The following tips were extracted from the Toronto Police Service, Division 22, March Bulletin, www.torontopolice.on.ca/d22/20110301-d22_community_bulletin.pdf
Almost everyone has an opinion on trends in break-and-enters, on why they occur or how to prevent them. Here are some facts regarding a few myths about break-ins.
Myth: Most residential break-ins happen at night.
NO, most residential break-ins actually happened during the day, when the majority of people are not home.
Myth: An alarm system is all that I need to protect my home and family.
Unfortunately, this is not the view shared by the average thief and you still may be at risk.
Residential alarms do indeed offer an increased level of security and some deterrence to criminals. However, alarms should not be considered as exclusive replacements for other home/business security measures, but used in conjunction with them. Example: An exterior mounted alarm with flashing strobe light could be used. This would alert your neighbours and have your neighbours as potential witnesses.
Myth: Most break-ins occur through a back door or window of the residence.
NO, the majority of break-ins occur through the FRONT DOOR or through a FRONT WINDOW. It is then very important to have properly secured windows and doors, the weakest points of home and business security.
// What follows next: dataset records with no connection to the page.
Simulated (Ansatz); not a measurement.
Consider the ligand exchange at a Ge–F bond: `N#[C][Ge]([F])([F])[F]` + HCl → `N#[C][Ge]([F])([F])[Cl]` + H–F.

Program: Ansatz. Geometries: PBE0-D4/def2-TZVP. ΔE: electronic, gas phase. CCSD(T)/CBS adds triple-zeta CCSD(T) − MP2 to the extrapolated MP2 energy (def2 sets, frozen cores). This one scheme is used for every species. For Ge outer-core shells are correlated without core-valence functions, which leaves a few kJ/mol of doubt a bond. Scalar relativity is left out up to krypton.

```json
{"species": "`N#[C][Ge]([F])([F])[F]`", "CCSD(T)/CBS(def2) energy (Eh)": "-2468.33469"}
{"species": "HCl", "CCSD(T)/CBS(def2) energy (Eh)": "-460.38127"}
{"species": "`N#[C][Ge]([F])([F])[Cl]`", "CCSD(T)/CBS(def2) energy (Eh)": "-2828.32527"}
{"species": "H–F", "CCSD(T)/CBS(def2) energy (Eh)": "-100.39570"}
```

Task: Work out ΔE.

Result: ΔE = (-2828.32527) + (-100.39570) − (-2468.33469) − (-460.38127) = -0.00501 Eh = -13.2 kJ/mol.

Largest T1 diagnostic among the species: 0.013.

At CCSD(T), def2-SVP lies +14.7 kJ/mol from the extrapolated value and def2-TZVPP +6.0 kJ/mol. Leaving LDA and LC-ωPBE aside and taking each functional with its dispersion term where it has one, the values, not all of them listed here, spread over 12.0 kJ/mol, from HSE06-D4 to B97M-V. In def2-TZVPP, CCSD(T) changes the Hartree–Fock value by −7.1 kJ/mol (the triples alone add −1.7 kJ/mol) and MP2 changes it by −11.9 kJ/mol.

Most windows can be pinned for additional security or with self-tapping screws in the upper track to prevent windows from being removed. Locks should have no plastic parts in the locking mechanism.
Some Helpful Hints:
· Do not allow strangers in the building lobby.
· When on vacation, do not inform everyone on the social network. Inform only a trusted neighbour.
· Cancel all deliveries, including the daily paper.
· Use timers to activate lights/radios at different intervals.
· Ensure all doors and windows are secured.
· Be a good neighbour and report any suspicious activity to police.